PORT TOWNSEND — The only municipality on the North Olympic Peninsula with Tree City USA designation from the national Arbor Day Foundation has lost its tree committee.
All five members quit, tendering a letter of resignation to the Port Townsend City Council on Friday.
The committee’s letter alleges a lack of support from the city and stalled projects — including a seven-month-old proposal for downtown’s aging street trees — as reasons for their departure.
One requirement to be designated as a “Tree City USA” is to have an active tree committee — which is why the committee was founded in 2004.
Nancy Stelow, a real estate agent who had been on the committee since it formed, said that, for the designation to remain with Port Townsend, the city would have to reform the committee.
“They have to put another committee together,” she said.
“They could replace it with a committee that plants a tree every year and that would work.
“Our goals were greater than that though.”

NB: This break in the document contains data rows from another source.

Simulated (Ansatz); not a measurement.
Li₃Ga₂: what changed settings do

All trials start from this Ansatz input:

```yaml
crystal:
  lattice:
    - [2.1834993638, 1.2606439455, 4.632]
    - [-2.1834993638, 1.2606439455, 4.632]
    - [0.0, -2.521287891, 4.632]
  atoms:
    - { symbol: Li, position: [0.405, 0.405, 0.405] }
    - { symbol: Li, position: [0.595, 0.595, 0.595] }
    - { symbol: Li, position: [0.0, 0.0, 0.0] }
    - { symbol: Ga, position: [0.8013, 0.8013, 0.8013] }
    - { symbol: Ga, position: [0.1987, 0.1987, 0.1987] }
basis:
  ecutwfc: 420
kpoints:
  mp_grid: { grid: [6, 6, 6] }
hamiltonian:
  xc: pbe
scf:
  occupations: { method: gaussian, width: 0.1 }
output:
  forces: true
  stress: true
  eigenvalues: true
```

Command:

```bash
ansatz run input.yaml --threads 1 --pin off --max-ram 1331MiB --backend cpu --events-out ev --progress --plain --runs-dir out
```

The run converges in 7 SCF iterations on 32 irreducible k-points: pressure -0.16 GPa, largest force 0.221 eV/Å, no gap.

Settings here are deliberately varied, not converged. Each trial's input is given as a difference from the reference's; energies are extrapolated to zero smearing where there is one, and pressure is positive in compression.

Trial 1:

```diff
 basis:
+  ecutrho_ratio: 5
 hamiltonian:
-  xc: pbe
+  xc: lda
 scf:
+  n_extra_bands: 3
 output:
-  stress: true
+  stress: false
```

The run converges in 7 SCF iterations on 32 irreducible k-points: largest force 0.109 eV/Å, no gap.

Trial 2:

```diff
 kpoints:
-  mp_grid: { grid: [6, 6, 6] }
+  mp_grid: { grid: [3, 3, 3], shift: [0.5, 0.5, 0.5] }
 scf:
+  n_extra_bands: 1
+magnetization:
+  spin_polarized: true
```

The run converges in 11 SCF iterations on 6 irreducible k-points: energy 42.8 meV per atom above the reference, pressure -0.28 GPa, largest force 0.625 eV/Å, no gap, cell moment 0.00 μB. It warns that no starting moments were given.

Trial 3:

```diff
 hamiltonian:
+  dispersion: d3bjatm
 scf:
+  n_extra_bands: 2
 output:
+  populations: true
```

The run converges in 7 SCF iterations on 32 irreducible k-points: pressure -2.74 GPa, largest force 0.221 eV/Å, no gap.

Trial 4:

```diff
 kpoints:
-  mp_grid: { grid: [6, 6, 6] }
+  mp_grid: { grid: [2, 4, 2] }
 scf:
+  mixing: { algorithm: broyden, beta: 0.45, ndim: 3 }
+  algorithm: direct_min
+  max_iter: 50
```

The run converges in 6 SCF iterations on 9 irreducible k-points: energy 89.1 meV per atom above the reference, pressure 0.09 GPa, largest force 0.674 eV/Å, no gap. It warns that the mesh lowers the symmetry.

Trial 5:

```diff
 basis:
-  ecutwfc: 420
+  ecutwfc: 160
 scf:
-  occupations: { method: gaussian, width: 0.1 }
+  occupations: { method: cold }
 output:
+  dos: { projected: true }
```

The City Council has not addressed the group resignation. Although council meetings are routinely held on Mondays, there was no meeting this Monday, nor will there be one next Monday, in observance of Labor Day.
Mayor Michelle Sandoval, who was on vacation in Canada on Wednesday, said she had not yet heard about the letter, and had no response.
City Manager David Timmons and Deputy Mayor George Randels were both unavailable for comment on Wednesday.